The justices end a six-year fight over 2011 congressional maps that diluted black voting strength in the state.

The two districts in question, District 1 and 12, were drawn in 2011 after the last Census and the 2010 midterms, as part of a nationwide and well-funded push by Republicans to reshape electoral maps and solidify a partisan advantage. In North Carolina, the state and federal congressional redistricting efforts also played part in the state’s ongoing conflicts over voting rights, and both sets of maps eventually found their way to state and federal courts.

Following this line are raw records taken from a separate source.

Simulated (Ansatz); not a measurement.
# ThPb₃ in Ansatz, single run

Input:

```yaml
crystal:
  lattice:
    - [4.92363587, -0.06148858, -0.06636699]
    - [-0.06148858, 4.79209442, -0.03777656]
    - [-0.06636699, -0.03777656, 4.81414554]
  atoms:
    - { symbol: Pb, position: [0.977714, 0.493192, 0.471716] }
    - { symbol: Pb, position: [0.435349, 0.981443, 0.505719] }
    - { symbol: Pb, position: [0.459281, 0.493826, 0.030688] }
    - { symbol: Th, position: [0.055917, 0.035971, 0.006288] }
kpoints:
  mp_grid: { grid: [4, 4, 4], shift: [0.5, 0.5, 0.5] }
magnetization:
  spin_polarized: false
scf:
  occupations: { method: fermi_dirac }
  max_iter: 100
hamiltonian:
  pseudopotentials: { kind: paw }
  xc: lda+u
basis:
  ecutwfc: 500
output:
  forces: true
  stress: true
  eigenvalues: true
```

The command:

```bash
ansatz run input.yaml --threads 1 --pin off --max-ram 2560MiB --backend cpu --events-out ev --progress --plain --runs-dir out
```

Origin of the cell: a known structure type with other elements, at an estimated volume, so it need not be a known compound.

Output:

The state Republican-led General Assembly made further tweaks to congressional districts that were already highly gerrymandered, and created a web of districts with little geographic coherence, in the process packing more black voters into certain districts and diluting their voting strength in others. District 12 already took the shape of a river cutting through the middle of the state prior to redistricting, but Republicans condensed its shape to connect black communities without picking up white voters in between. At times, the district was barely wider than the I-85 corridor that connected major black community centers in North Carolina’s Piedmont region.
Republicans pursued the opposite tactic with respect to District 1, trimming its low-density eastern regions to add almost 100,000 people from black neighborhoods around Durham. The result in both of these districts was black majorities among the voting-age population, with the black voting-age population (BVAP) increasing by four percentage points in District 1 and a whopping seven percentage points in District 12.
Drawing electoral districts based on race is not prohibited under the Constitution or the Voting Rights Act, but court interpretations of the VRA provide a three-item test (known as the Gingles test, after the 1986 Thornburg v. Gingles case) of when creating majority-minority districts is acceptable or even necessary for protecting racial minorities. Those conditions are the compactness or coherence of the minority group in question, the political cohesion of that group, and the likelihood of white voters tending to vote against that group’s preferred candidates if given a majority.
Indeed, Republican lawmakers tried to use the Gingles preconditions and the Voting Rights Act to provide legal cover for their maps, releasing a joint statementsaying “the State has an obligation to comply with the Voting Rights Act,” and claiming their new maps were actually fixes to older VRA violations by previous state legislatures. But when plaintiffs from the gerrymandered districts sued the state, the Middle District court of North Carolina found their reasoning was more likely to have been aiming at racial dilution in other districts. In District 1, the court found, white voters often tended to vote along with black voters to elect “crossover” candidates, which means that the new district boundaries clearly didn’t meet all of the Gingles preconditions.